People who talk with their mouth full of food, plug sockets left on without anything plugged in and people “borrowing” my stuff without my permission. Grr. But, nothing quite annoys me like lens flare. It’s the bane of TV and film. No, it’s not arty to obscure what’s happening on-screen with blinding light, it’s stupid.

What brought this ridiculous technique back into the limelight for me was BBC’s new Trust Me drama series, starring the newly announced 13th Doctor, Jodie Whittaker. I sat down with my parents out of interest to watch Jodie play a ‘doctor’, before becoming THE Doctor, and it all seemed tame and enjoyable, until we moved to the operation theatre. Oh my god, my eyes. My poor, relaxed eyes. Lens flare, lens flare and lens flare. Every light becomes a blinding beacon of burning rays directly penetrating your eye sockets and resulting in a migraine. I wish they warned me to wear my sunglasses before sitting down to a relaxing drama programme, jeez.

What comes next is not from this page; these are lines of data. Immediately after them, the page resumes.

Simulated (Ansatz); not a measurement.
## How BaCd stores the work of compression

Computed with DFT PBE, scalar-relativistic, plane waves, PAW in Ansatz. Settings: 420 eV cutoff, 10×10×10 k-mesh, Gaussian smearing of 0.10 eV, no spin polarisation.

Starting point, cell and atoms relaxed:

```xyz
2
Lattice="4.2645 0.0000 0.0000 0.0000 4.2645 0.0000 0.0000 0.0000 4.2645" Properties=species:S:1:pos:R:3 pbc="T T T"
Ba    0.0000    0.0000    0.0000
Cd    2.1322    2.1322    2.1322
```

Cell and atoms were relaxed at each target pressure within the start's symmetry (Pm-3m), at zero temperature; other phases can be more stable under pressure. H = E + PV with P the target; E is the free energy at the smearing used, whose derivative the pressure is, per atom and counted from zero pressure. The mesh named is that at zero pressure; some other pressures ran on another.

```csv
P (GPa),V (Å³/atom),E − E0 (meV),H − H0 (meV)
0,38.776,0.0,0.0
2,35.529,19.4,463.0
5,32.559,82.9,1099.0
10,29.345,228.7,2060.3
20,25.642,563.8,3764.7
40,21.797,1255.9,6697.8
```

It’s not just BBC’s Trust Me series that is guilty of trying to permanently damage the audience’s eyes, either. Nope, the most well-known perpetrator is the new series of Star Trek films. Jesus, Abrams, what were you thinking? I’m still uncertain as to what 80% of the first film entailed because I couldn’t see who was talking and what was going on. Does anyone even know what the inside of the Enterprise even looks like? Is it just walls of light? How aren’t the crew burning up? These are the crucial questions on my mind.

This amazing video on YouTube really justifies my gripe with lens flare. It’s not a “small” thing that I can ignore or just move on from, it’s so fundamental to the film that all three Star Trek films feature the style. J.J. Abrams has attempted to explain his excessive use of lens flare in his films, saying that “I love the idea that the future that they were in was so bright that it couldn’t be contained and it just sort of broke through…”. I can kind of see where he’s coming from? Nah, not really, he’s crazy. No matter what you say J.J., lens flare will never prevail!

I would love to discuss with you the fine details of using lens flare in film, but the thought of doing so makes me angry. So, instead I’m going sit in a dark room, close my eyes, and wait until the next episode of Game of Thrones comes on.